I'm struggling to understand your concern here, but I think I see why you're concerned. I think you are under a false impression here. If I was suggesting the whole sun (by size) is made of solid iron, there would be a *serious* problem, and I think that's what you believe I am suggesting. I'm not. I'm simply suggesting that whatever "structures" exist in the sun, and were we to count up the elements (by weight), most of the overall mass of the sun would come from iron. There is a big diefference between these two ideas. I think you are suggesting that we aren't starting with the same mass, but we are starting with the same mass. I'm simply going to end up with "less" hydrogen, and "less" helium to make up for the extra iron in my model, but I still cannot exceed the total mass in my model *without* going back to that rock on a string explanation.

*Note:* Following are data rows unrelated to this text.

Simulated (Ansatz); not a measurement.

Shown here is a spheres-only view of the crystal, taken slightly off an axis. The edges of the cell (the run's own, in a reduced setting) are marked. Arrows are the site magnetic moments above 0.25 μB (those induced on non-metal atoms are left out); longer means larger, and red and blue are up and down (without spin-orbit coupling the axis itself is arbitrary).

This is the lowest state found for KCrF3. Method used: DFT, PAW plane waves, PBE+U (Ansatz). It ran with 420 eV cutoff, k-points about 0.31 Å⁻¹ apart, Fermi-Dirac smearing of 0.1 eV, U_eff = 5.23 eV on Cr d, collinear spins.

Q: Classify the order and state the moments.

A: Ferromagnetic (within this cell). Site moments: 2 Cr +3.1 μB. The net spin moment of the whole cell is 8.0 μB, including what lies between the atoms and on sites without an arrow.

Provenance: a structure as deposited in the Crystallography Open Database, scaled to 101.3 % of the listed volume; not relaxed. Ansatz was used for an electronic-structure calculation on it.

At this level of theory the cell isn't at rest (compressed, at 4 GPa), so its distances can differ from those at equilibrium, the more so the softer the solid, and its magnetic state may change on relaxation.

Since the sun could have a more dense outer shell like the water shell video, it may very well be that the inside of the sun is less dense than the outside crust. Again, the crust might be very thin, and technically the crust need not even contain much of the iron, expecially if there is nuetron crust somewhere in the core. There are many possible configurations that might work, as long as I don't exceed the total mass the gas model theory is predicated on.

Think more in terms of having a pickup truck, where you can carry a total load of 1 ton. You can have a ton of feathers on the truck or a ton of iron on the truck, or a combination of some feather and some iron. As long as you don't exceed a ton, it's not a problem.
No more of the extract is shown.